Since this question is likely to be closed fast (it fits in well with the original idea of SO, but not with current "policy") I'm adding this answer quickly so that I can continue writing it. I disagree that strongly with current policy, for this particular kind of case. So…
About the topic.
Memory management is an extremely large topic. However, your questions about it, e.g. “does the memory start storing at address one”, concern the very basics. And this is small topic, possible to answer.
The C++ memory model.
/ Bytes.
As seen from the inside of a C++ program, memory is a not necessarily contiguous sequence of bytes. A byte is in this context the smallest addressable unit of electronic memory (or more generally of computer main memory, if other technologies should become popular), and corresponds to C++ char. The C++11 standard describes it thusly, in its §1.7/1:
“A byte is at least large enough to contain
any member of the basic execution character set (2.3) and the eight-bit code units of the Unicode UTF-8
encoding form and is composed of a contiguous sequence of bits, the number of which is implementation-defined”

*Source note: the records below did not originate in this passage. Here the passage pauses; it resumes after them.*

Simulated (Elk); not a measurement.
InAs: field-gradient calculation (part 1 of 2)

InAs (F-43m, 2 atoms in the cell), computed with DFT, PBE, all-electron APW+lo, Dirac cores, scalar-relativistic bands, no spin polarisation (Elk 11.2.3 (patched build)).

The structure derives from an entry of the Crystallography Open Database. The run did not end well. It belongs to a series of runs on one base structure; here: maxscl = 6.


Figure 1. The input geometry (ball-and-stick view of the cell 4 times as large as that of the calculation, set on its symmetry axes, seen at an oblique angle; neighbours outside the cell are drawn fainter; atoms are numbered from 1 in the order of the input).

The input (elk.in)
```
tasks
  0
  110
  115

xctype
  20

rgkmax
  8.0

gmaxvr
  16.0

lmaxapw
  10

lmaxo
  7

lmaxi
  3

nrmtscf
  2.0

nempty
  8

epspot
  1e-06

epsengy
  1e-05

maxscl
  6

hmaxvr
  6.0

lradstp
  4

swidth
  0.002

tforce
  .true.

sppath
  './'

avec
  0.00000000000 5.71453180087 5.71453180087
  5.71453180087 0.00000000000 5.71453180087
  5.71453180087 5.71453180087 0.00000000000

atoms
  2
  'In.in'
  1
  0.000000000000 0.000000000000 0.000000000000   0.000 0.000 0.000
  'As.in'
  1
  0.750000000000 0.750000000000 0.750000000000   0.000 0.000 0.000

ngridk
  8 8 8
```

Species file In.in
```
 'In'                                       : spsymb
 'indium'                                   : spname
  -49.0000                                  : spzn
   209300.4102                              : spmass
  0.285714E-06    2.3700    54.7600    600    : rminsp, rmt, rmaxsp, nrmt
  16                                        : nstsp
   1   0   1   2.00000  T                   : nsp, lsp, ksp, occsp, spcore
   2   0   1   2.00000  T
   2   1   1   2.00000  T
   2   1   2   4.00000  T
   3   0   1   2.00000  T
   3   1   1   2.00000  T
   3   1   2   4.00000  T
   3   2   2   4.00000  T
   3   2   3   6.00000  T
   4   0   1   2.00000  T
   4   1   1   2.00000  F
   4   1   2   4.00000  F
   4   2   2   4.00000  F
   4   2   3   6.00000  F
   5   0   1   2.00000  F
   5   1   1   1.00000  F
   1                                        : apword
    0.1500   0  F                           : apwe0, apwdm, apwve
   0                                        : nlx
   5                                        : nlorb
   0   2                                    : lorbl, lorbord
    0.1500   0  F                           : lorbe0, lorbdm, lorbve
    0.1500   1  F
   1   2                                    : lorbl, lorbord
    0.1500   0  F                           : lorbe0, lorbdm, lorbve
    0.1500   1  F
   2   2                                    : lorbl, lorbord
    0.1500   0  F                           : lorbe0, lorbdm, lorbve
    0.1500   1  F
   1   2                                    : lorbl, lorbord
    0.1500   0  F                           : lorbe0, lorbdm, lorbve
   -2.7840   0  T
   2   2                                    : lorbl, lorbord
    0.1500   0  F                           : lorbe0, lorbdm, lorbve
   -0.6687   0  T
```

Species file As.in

Essential facts about C++ bytes:
A byte is at least 8 bits.
In practice it’s either 8 bits or 16 bits. The latter size is used on some digital signal processors, e.g. from Texas Instruments.
The number of bits per byte is given by CHAR_BIT.
This macro symbol is defined by the <limits.h> C header. It yields a value that can be used at compile time. An alternative way to designate that value is std::numeric_limits<unsigned char>::digits, after including the <limits> C++ header.
unsigned char is commonly used as a byte type.
All three variants of char, namely plain char, unsigned char and signed char, are guaranteed to map to byte, but there is no dedicated standard C++ byte type.
/ Locations.
A value of a built-in type such as double typically occupies a small number of bytes, contiguous in memory. The C++ standard, in its §1.7/3, refers to that, the bytes of a basic value, as a memory location. The essential fact about locations is that two threads can update separate memory locations without interfering with each other, but this is not guaranteed if they update separate bytes in the same memory location.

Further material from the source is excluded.